Large organisations which are seeking to harmonise HSE management across their different processes and sites often look, among other actions, to deploy a set of rules such as ‘Golden Safety Rules’. But do they work? Is this the right name for them? And how do you go about naming, defining, implementing and enforcing them?
Is the ‘rules’ word a turn-off right from the beginning? Does making them ‘golden’ elevate them to the right spot? Is that spot weakened if you paint every rule with gold? Should only those rules which help to reduce the risk of serious injury and death be given the golden touch? Or should you name them by making the benefit explicit (Life Saving Rules?) Should you up the fear factor with the threat of punishment from a higher power (Cardinal Rules?). And if you call them something like ‘Safety Non-negotiables’ are you prepared to follow through on the punishment if these rules are violated?

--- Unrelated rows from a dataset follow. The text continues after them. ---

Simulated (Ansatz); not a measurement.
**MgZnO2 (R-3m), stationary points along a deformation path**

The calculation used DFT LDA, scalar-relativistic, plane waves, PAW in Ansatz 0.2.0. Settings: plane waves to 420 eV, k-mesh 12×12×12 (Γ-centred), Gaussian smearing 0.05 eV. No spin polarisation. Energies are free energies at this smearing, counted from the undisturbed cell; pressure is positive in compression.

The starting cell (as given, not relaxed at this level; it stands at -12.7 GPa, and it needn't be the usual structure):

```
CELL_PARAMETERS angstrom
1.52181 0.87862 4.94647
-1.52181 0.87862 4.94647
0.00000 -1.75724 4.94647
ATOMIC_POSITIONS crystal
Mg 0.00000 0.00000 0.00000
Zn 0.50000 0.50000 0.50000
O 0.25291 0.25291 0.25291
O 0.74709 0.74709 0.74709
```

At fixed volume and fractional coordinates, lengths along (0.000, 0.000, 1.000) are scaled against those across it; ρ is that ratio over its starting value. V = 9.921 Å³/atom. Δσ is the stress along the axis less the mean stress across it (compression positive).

Setting and enforcing rules is not an easy concept – after all, we are all human and the last thing a company wants to do is to take away the ability of people to think for themselves, to identify and understand risk and use their own initiative.
So, why are rules needed?
If we don’t follow rules, accidents will happen.
Studies of off-shore installations found that ‘failure to follow rules’ is the third most important perceived cause of accidents (after ‘not thinking the job through’ and ‘carelessness’). And Dutch studies of the chemical industry regarding loss of containment also found that 50% of incidents related to problems with procedure.
How effective are rules?
But just having the rules isn’t enough! A study of safety rules in the Dutch railways showed that:
- only 3% of workers used rules often, and almost 50% never!
- 79% thought there were too many rules
- 95% thought that if they kept to the rules, work couldn’t be completed in time.
Similarly, a survey of 400 operators and managers in the chemical industry cited these reasons for not following procedures:
- 62% said that, if followed to the letter, the job couldn’t be done in time
- 70% expressed the view that people assume they know what’s in the procedure
- 34% resented being told how to do their job and saw rules as a restriction and a slur on their competence.